By Lisa Ferdinando, DoD News, Defense Media Activity
WASHINGTON -- The Defense Department yesterday released its
annual report on sexual assault in the military, which shows an increase in
reporting of assaults, but officials stress that more work needs to be done to
eliminate the crime from the ranks.
The report for fiscal year 2017 says military services
received 6,769 reports of sexual assault involving service members as either
victims or subjects of criminal investigation, a 9.7 percent increase over the
6,172 reports made in fiscal 2016.
"Over the last decade, the department has made
progress,” Elizabeth P. Van Winkle, the executive director of DoD’s Office of
Force Resiliency, said in a Pentagon media briefing today.

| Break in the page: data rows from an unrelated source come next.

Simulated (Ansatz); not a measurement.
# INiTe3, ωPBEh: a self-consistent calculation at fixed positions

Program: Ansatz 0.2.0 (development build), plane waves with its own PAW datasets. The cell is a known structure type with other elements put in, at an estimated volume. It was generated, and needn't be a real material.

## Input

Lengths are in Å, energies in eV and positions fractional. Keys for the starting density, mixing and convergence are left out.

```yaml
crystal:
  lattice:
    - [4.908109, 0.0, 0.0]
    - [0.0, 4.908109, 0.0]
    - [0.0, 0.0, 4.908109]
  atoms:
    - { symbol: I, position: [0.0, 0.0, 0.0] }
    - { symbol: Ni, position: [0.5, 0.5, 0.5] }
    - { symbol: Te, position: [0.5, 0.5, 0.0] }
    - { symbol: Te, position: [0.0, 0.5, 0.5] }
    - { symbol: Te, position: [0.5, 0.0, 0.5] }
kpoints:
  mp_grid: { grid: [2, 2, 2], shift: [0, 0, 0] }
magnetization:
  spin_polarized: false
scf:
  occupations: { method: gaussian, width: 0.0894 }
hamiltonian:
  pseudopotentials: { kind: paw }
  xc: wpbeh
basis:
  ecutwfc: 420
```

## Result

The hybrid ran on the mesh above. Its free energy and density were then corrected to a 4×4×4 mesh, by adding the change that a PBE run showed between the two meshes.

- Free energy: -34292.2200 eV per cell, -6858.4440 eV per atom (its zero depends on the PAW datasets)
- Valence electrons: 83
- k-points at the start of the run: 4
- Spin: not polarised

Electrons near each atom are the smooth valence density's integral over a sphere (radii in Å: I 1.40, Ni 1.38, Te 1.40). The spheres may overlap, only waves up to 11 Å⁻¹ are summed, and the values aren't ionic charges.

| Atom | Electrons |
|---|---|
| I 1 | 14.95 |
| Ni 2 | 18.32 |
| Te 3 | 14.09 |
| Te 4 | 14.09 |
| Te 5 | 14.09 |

Fewer service members experience sexual assault than
compared to previous years, and more service members than ever are “making the
courageous decision to report their experiences and to receive restorative
care," Van Winkle said.
"While the progress we’ve seen provides some comfort,
we neither take it for granted nor are we under any illusions that our work is
done," she said.
Of the 6,769 reports of sexual assault in fiscal 2017, 5,864
involved service member victims. The remaining 905 reports involved 868 victims
who were U.S. civilians or foreign nationals and 37 victims for whom status
data were not available, according to the report.
Eliminating Sexual Assault from Ranks
“Preventing sexual assault is our moral duty,” Defense
Secretary James N. Mattis wrote in an agencywide memo for Sexual Assault
Awareness and Prevention Month. “By its nature, sexual assault is one of the
most destructive factors in building a mission-focused military.”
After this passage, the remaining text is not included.